In July 2018, Alliance Against Displacement held a panel in Nanaimo called “Poverty and Discontent: The Legal Roots of Anti-homeless Hate.” This panel discussion took place as public hostility against Nanaimo’s Discontent City was simmering. It was another month before this hate reached its boiling point, where vigilantes partnered with the Soldiers of Odin to organize two openly anti-homeless, far-right demonstrations that threatened to attack the homeless camp. This speech was given at the panel by AAD organizer Listen Chen.

The themes in this talk resonate today, as hatred against homeless people is being verbally taken up by Maple Ridge’s Mayor Morden and BC Liberal leader Andrew Wilkinson, who are calling for a coalition of municipalities to gather around the banner of refusing modular housing projects in their communities. The Volcano is publishing this talk because it presents a helpful outline of the ways that the ideologies of anti-homeless hate originate in Canada’s legal frameworks that guarantee individual rights to own, trade, and profit from property.

In July at Anita Place tent city in Maple Ridge, cops tried to take a homeless woman’s truck, under the direction of a Parks officer. As soon as someone yelled out about what was happening, other residents came over and stood with her, physically blocking the police from moving the truck with their bodies. At the same time, an AAD organizer called the media and started recording the incident on their phone. Facing the mounting pressure of a collective resistance, the cops eventually backed off.

Now, imagine if this woman had been alone, parked by the river and living out of her truck. There is no way she could have resisted being forcibly displaced. I think this story can help us explore the relationship between poverty and the law, as well as the relationship between homeless people’s power and the law.

Surrey RCMP policing the homeless as they sweep the 135A Strip

Protecting property from homeless people

We might say that we live in a culture of anti-homeless hate, where people’s attitudes toward homeless people are discriminatory. But homeless hate is more than just social stigma and negative feelings. For this talk, I want to try to answer the question: what is the root of this hatred? How do we explain the ways in which our society is built to hate on homeless people?

The mandate of the police is to protect “people and property.” Think about how much money the government pours into a service that makes sure that property remains “safe”. What does it mean for property to be in danger? From a business owner’s perspective, the mere presence of homeless people near their business puts their property in danger.

When I put it that way, I’m sure that many of us agree that it is dehumanizing to frame homeless people as a threat to private property. But I think we should look past our own feelings to the ways in which, no matter how you and I feel about it, these are the laws that govern our society. The Canadian legal system, which the police arm, functions to protect property. People who have no property are not seen as worthy of police protection – they are not even seen as human.

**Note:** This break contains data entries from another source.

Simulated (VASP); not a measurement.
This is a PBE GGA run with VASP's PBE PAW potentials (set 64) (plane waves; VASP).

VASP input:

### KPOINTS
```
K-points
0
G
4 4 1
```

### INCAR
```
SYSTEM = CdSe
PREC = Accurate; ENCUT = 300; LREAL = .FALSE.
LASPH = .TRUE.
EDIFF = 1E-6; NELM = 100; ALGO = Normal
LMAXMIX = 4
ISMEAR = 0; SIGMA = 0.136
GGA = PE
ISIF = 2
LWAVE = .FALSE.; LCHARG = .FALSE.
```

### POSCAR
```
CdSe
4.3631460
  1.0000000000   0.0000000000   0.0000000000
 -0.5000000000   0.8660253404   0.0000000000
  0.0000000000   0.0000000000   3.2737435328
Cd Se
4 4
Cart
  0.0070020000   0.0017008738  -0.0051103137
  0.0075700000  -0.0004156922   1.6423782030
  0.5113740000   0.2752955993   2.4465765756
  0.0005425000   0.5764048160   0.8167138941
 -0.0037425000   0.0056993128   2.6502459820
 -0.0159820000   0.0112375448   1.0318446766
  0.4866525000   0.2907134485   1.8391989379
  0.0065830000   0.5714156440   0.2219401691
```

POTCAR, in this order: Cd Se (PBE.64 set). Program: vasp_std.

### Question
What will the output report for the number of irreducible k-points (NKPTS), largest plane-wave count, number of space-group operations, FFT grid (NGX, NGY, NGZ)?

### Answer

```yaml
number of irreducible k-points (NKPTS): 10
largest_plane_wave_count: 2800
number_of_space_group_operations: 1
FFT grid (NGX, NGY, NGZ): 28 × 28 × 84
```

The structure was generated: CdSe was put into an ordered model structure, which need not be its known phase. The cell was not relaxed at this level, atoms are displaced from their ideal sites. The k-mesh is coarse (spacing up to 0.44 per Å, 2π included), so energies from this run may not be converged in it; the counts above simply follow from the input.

This is because the basic right enshrined by the Canadian Charter of Rights and Freedom is to own and trade property. So when I say that homeless and property-less people are not seen as human, I mean not only in the eyes of bigots, but in the eyes of the law. In other words, personal prejudices are a reflection of our decidedly impersonal legal system.

Liberal personhood under Canada’s Charter of Rights and Freedoms

The idea that the Charter is about the right to own and trade property can be hard to grasp. One way I think about it is that the Charter defines who a “legal person” is, and homeless people are not recognized as legal persons until they band together, break the law, and stand their ground. Only through collective struggle do they become legible as persons.

Another way to think about property and Canadian law is to think about how property itself is a tool of settler-colonialism. Property – whether private, public, or Crown, is a means to dispossess Indigenous people from their land and snuff out their economies. One obvious example is the Indian Act, which used the division between “status” and “non-status” to ensure that Indigenous territory would become property, that could only be passed on in certain ways. Not only did this legally impose the category of “property” onto Indigenous territories, but it attacked Indigenous practices of passing on hunting and gathering rights. Indigenous economies are about a relationship to land, not the ownership of it. But in a society based on property, land must always be owned – whether by private individuals, cities, provinces, or the Crown.  

In a nutshell, Canadian law is based on a “legal personhood” that is tethered to property ownership, so expanding the reach of the law will never, in and of itself, lead us to the end of the exploitation and violence of capitalism and colonialism. I think this is why we should be upfront about the reality that tent cities are breaking laws. They are breaking laws that are designed to make sure that the owners of property hold all the power in our society, and everyone else has to rely on methods of survival that expose them to exploitation and/or criminalization.

Gaining “rights” will not make us free or housed

Yes, we’re breaking the law, not on the basis of a technicality, but on the basis that the way tent cities relate to property is fundamentally at odds with how the Canadian settler-colonial government does – we occupy land in order to use it, which is outside of the property ownership rights framework the law enforces. Our goal, then, shouldn’t be to make tent cities “legal” – which would just mean that instead of building housing, the government would normalize tent cities as outdoor shelters. Our goal should be to keep building people’s power and fighting back against the cops while remaining outside the law. Tent cities have shown us that if people are organized and fight together, the police can be held at bay.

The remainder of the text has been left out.